Meeting regulatory requirements is the biggest influence on IT planning among general insurers in the Asia-Pacific region, according to research and advisory group Celent.

Growth and innovation has declined as a priority.

A survey of regional chief information officers shows many insurers plan to increase their IT budgets by about 3% this year.

About 57% of these insurers have IT budgets between 1% and 3% of direct written premium,

22% are at 4-6%, and 7% allocate more than 6% of direct written premium.

In the previous survey, no insurers allocated less than 1% of direct written premium to IT, but this year 14% do.

About 29% of IT budgets will be spent on staff, 20% on hardware and communications, and 51% on external software and services – up from 36% last year.

Digital change remains a leading priority for chief information officers, with 87% of respondents reporting projects under way, while 7% will start this year and 7% are in the planning phase.

Operational excellence is the second most important initiative, with 73% saying such programs are underway, 13% completed, 7% about to begin and 7% planning.

Artificial intelligence is attracting more interest, with 27% saying projects are under way, 20% to begin this year and 33% in planning.

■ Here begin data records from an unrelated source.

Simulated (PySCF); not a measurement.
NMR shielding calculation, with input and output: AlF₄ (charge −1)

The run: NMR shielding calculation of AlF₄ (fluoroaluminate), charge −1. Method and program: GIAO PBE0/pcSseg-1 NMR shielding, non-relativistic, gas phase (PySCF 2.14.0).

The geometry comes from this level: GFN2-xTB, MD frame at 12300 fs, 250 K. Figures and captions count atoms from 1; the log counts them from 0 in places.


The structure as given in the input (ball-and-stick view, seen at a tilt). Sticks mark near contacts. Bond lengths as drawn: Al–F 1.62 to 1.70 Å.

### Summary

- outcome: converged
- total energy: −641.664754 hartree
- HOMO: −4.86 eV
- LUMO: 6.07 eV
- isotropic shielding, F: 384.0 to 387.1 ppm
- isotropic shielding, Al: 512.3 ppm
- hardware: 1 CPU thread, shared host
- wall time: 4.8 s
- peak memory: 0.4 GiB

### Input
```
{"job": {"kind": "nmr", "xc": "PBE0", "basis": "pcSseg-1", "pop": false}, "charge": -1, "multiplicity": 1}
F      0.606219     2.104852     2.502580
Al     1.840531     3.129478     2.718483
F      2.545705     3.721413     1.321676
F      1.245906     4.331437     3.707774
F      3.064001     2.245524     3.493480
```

About 63% of respondents are monitoring insurtech activities and offerings.

“As the property and casualty industry enters the second year of the insurtech era, the challenge of balancing the needs of incumbent systems on the one hand against possible disruptive technology on the other is becoming acute,” Celent says.

Surprisingly, innovation is not under consideration by 13% of the region’s insurance chief information officers.